Based on an archive consolidation featuring Americans of all ages, ethnicities, regions and occupations reading aloud their favorite poem along with an explanation of the producers' goals, the project demonstrates Pinsky's devotion to promoting the "individual and personal scale of poetry," which also extends into the overall position and specific meaning of art and poetry in our nation at large.

A recent CNN poll, "Have Robert Pinsky and his Favorite Poem Project prompted you to think about poetry more often?" garnered a 74 percent affirmative response.

And college students are not missing out on poetry's rewards either. Indeed, as University English professor Craig Dworkin pointed out, "Half a century ago, a typical student would have taken a poetry class as one of their core courses in college — today, that's not the case."

But Pinsky explained that people should not let speculation over poetry's obsolesence fool them.

"There seems to be a considerable increase in the popularity of poetry," he stressed. "This generation of college students, beginning when you were three or four years old, have been subjected to many waves of mass art, based on performance and spectacle — in that context of mass art (some of it very good), an art based on the individual reader's breadth has a special value," he said. "Like certain styles of grooming in your generation, poetry embodies something not part of mass culture, of performance or spectacle."

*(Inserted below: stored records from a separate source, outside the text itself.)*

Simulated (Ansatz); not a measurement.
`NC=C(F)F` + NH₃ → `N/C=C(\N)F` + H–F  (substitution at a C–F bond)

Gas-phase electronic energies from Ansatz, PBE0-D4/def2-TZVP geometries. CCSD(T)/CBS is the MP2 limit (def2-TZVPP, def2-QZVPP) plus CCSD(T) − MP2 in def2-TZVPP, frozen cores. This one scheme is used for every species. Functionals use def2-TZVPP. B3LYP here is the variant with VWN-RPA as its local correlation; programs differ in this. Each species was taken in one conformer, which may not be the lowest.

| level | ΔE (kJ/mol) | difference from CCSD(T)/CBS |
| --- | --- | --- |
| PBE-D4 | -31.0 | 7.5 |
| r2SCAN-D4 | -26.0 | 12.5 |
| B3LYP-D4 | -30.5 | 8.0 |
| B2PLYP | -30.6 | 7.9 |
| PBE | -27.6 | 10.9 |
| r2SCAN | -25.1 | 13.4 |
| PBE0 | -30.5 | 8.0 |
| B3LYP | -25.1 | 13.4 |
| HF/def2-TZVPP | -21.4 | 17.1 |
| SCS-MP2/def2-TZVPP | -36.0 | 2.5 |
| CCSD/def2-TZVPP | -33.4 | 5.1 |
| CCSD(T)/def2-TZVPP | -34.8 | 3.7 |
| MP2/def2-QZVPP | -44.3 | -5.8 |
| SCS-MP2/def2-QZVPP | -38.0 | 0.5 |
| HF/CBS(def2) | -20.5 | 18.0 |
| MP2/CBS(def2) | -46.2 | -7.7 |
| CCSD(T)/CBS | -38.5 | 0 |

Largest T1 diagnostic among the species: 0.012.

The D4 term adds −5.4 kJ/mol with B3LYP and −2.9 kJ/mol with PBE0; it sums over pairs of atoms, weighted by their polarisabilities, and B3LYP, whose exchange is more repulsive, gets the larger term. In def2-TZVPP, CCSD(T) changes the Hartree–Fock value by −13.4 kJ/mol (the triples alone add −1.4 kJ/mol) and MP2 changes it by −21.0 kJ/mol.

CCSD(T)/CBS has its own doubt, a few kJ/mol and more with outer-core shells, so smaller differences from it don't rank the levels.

Indeed, Dworkin added, "Many students say they don't like poetry — but that's like saying you don't like music because you've only ever heard polkas."

"Same is true for poetry. You have to keep looking until you find the writing that really blows your mind," he said.

Lia Romeo '03 attested to this, saying she knows a good poem when she reads it. "Essentially it comes down to this," she said. "When I read something and it takes my breath away and for a little while I feel like more than whatever I was before."